Roenicke reiterates aggressive running philosophy

Carlos Gomez was thrown out trying to steal third base with two outs in the seventh inning of Saturday’s 4-1 win over the Dodgers, with Jonathan Lucroy at the plate going for his fourth hit of the night, and, no, manager Ron Roenicke was not happy about it.

But in a lengthy discussion about the matter Sunday morning, Roenicke explained why he’s going to continue giving Gomez the green light.

“I thought about [putting on a stop sign] last night because I really didn’t want him going and getting thrown out,” Roenicke said. “He knows that when he goes, he needs to be safe in that situation. It can’t be a question. He knows he needs to be safe.
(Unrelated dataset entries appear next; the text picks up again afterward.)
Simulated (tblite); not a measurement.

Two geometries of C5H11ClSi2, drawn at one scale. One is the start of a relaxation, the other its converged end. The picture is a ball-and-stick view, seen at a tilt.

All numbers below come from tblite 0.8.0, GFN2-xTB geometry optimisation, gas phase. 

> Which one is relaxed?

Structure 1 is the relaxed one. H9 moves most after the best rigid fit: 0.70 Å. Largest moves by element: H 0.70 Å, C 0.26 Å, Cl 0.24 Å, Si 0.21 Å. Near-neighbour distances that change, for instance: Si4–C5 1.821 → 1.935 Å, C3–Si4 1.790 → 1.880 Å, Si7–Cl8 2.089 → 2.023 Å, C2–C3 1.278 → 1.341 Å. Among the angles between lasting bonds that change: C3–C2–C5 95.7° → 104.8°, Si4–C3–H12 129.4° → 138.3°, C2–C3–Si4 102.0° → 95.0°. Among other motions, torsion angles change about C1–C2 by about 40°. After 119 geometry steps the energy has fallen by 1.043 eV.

“But in saying that, when you take things away from a player, and you don’t allow him to do things, they get frustrated and then you see it starting to get into the other parts of their game. It’s a battle I’ve tried to do before, and I do take guys off [running on] their own at times, but it’s just, ‘What are the negatives that are going to come from it?'”

The positives of letting a player be aggressive, Roenicke has argued and will continue to argue, no matter how loudly anyone screams about “bad baserunning,” far outweigh the negatives of an occasional “dumb out.”

No one is going to convince Roenicke otherwise.

“If you rein him back, then you don’t get any of the other [good] stuff you get from him,” Roenicke said. “That’s what this whole thing has been about. That’s why [Gomez] has turned into a good player, I think. They’ve tried to do this [pull back Gomez's raw aggressiveness] for years with him, and it hasn’t worked, and they haven’t gotten the player I think we have right now. The pluses outweigh the minuses.”

He feels that way in general — that being super aggressive on the bases generates more positive than negative, both because, in Roenicke’s view, it disrupts opposing teams and makes his own players better in every other facet of the game.

There’s no metric to measure that. Roenicke simply believes it to be true, and anyone arguing with him otherwise is wasting breath.

“Absolutely, there’s no question about it,” Roenicke said. “If you feel free to do things and you’re aggressive, it carries over into all parts of your game. No question. This whole game is about what goes on upstairs. These guys are all talented by the time they get to the big leagues, they all have physical talents. But it’s the mental part.”

Asked whether he developed this philosophy during his own playing career, or subsequently as a Minor League manager and big league coach Roenicke said, “I was a different player than these guys are. I was talented, but not even close to these guys, so I had to really think my way through it. So I did not make mistakes like this. Like, when you’re on second base and a ball is hit in front of you — you’re taught in Little League how you don’t go. Well, I never went.

“Sometimes these guys go. I saw Derek Jeter do it two weeks ago. So it’s a different game, a different era. Guys are freer to do things more now than they’ve ever been. Some guys, mentally, you can tell things to and it doesn’t affect their game. David Eckstein, I could tell him anything and it made him better. A lot of these guys, I tell them something and it restricts their game and now, all of a sudden, they’re not instinctive anymore. Now you don’t have a good player. It’s all types.”

Does it make him crazy sometimes?

“Sometimes,” Roenicke said with a smile.